So far, our meals have been complete with a variety of food, flavor, texture and eye appeal. It took a bit of research and thoughtful planning; but, I'm happy to report, everyone is happy.
At lunch, yesterday we had shitaki mushrooms/vegetable soup with pita chips, a garden fresh salad with boiled and marinated edemame, and melon for dessert.
For dinner, couscous salad with broccoli, red onion, cucumber, green onions, parsley and dried cherries, followed by a garden burger with sauteed peppers. Apples for dessert.
I could list the meals we had on previous days. My point is to admit that this experiment is going very well; I'm sleeping well; I feel full of energy.
More importantly, my daughter is loving that someone is cooking for her.
On today's menu:
Lunch--leftover shitake soup and chickpea salad.
Dinner-Baked shells, stuffed with tofu, parsley, olive oil, garlic, topped with a marinara sauce and toasted bread crumbs. Avocado and arugula salad.

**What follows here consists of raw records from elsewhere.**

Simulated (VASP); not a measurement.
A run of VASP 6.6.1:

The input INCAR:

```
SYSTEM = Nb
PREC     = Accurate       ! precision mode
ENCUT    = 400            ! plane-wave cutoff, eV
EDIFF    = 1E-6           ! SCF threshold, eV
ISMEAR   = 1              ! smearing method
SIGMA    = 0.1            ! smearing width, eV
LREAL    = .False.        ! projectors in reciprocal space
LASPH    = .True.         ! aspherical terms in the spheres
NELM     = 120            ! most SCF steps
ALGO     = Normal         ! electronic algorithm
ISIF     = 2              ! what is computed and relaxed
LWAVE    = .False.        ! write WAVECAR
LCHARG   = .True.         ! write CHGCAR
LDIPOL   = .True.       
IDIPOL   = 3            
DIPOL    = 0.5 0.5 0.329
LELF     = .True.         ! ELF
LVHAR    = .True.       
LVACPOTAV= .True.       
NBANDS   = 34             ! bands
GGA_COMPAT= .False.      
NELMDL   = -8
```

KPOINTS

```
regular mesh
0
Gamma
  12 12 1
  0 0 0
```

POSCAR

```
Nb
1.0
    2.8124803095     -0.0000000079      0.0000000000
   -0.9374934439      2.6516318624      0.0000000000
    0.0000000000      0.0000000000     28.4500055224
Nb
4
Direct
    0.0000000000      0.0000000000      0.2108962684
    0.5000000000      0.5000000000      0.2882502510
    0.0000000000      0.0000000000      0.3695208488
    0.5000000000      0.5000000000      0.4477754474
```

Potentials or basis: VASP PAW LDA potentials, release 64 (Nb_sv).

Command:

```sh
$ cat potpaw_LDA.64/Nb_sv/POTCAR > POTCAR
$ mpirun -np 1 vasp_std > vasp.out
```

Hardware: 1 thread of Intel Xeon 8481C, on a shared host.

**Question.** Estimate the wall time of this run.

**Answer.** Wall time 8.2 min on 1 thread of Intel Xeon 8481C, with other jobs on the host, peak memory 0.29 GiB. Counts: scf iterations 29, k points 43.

For dessert, whole wheat walnut muffins made with apple sauce and a product called egg substitute from Red Mills.
To make my job easier, I shopped at Whole Foods, a gourmet specialty shop that caters to localvores and vegetarians. The place has an entire section of bulk foods, including a product I never knew existed, flaked nutritional yeast, something my daughter swears by. I got lost in the produce section; looked in awe at all the choices of products available to this lifestyle.
The best part of all this? I'm now convinced that this is not a fad; it is a thoughtful lifestyle, where eveything that is ingested is carefully selected for its wholesomeness and nutritional boost.
This old dog needs to shed a few pounds and learn some new tricks.
We are never too old to try something new.